Gritty is a Batman movie, a Daniel Day Lewis role. It’s not a word most of us would use to describe our realities: “I guess anything to do with teenage protagonists that are growing up in less than affluent neighbourhoods is often, I think, described as gritty.”

Though at 19 her resume is already impressive, and includes praise from both Dave Eggers and Paul Kelly, Pham is very matter of fact about her accomplishments. She says she was arrogant around the ages of 15 and 16 – but it is hard to imagine. She is now in her second year of university, majoring in philosophy and minoring in creative writing.

The story in her debut novel was important for Pham to get out; it was a way to interrogate her identity and community, and its evolution mirrored hers as a writer. The first draft was written as part of a novella writing program run by the Story Factory, a non-profit centre in Redfern and Parramatta which runs free creative writing and storytelling programs in marginalised communities, and has ties to Eggers’ 826 Valencia organisation.

Pham often felt stifled in English class, she says. “But when you walked into the Story Factory it was like, even before you’d written anything, they treated you like you were a respected writer already. Everything you wrote they gave very careful consideration.”

Richard Short, who worked with her at the centre, described how shy she was at first. “She wasn’t really keen to share – and then she shared a piece that was from an early section of the novel and it was fantastic. It was just unbelievably good.”

Sydney Story Factory co-founder Cath Keenan says: “One of the things we say here is: ‘Reading is access but writing is agency.’ If you can’t write well you can never get the most out of your education, and you can’t properly articulate yourself to the world – so a lot of it is about building skills and confidence. But it’s also about showing young people that their stories matter and that they will be listened to and that they are important.”

While Pham is glad to be having a book published, for her, being heard is the most vital aspect – and always has been. “[That’s why] I used to write fan-fiction, because you would post something and then people would comment. Just knowing that your work was being read was enough.” She pauses: “I think that’s the hardest thing as a writer: to have your work be read.”

At 12 “I was writing One Direction fan-fiction a lot”, she says with a laugh. “Like, every day.” She cringes about it now but it’s valuable for the cultural insight it offers. “The protagonists were always white and I could describe in perfect detail all of their features – but I never even tried describing Asian features. I probably just put in ‘almond eyes’ or something. That’s how little I looked at the people around me. I didn’t see any beauty at that age. There’s a lot of self hate at that age – and just wanting to be white.”
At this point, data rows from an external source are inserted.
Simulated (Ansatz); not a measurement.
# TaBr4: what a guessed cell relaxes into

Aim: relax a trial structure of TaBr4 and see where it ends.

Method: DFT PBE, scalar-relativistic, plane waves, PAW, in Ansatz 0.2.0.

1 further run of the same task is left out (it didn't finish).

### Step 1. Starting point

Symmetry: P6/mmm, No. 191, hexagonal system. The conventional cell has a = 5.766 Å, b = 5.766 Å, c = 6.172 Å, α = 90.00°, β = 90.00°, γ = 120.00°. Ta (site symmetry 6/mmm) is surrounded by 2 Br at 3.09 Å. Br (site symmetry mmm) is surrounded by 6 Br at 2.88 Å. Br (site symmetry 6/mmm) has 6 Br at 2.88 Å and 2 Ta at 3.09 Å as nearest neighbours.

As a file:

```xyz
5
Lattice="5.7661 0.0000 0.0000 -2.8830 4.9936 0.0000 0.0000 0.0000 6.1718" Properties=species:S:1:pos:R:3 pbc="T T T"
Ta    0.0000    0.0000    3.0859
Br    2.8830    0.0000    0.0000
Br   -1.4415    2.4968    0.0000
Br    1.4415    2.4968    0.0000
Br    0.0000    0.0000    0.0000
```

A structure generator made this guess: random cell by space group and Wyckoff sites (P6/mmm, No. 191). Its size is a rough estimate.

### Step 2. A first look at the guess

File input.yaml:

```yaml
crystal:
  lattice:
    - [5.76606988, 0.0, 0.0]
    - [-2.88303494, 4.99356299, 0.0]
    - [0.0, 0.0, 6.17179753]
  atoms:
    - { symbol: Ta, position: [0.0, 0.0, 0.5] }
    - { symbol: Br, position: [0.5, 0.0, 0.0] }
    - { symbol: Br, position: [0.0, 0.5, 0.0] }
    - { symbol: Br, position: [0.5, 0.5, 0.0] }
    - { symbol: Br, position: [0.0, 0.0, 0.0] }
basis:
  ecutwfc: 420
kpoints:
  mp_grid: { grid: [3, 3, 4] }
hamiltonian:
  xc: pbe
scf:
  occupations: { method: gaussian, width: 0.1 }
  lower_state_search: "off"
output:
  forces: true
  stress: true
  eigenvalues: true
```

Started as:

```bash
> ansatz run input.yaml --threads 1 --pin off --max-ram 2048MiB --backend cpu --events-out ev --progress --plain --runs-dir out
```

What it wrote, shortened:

That all started to shift when she was 13 and got into spoken word poetry. Pham started watching Miles Hodges’ performance videos and reading civil rights era literature, including James Baldwin. “I really did a 180 and started trying really hard to appreciate, really only appreciating Asian culture … basically minority cultures. And now I’ve found more of a balance I think. When I started writing The Coconut Children I was very much: ‘This is for my people.’ And it still is but, you know, I hope that it’s more universal than that.”

In the end, it all comes back to family; it spills out of the page and into real life. The book contains numerous untranslated Vietnamese phrases, which Pham worked closely with her father on. But “He hasn’t read the whole thing,” she says. “No one in my family has yet – I guess I keep pushing it away from them, like, ‘Please don’t read it yet! It’s not ready, it’s not ready!’ ” Pham says with a laugh.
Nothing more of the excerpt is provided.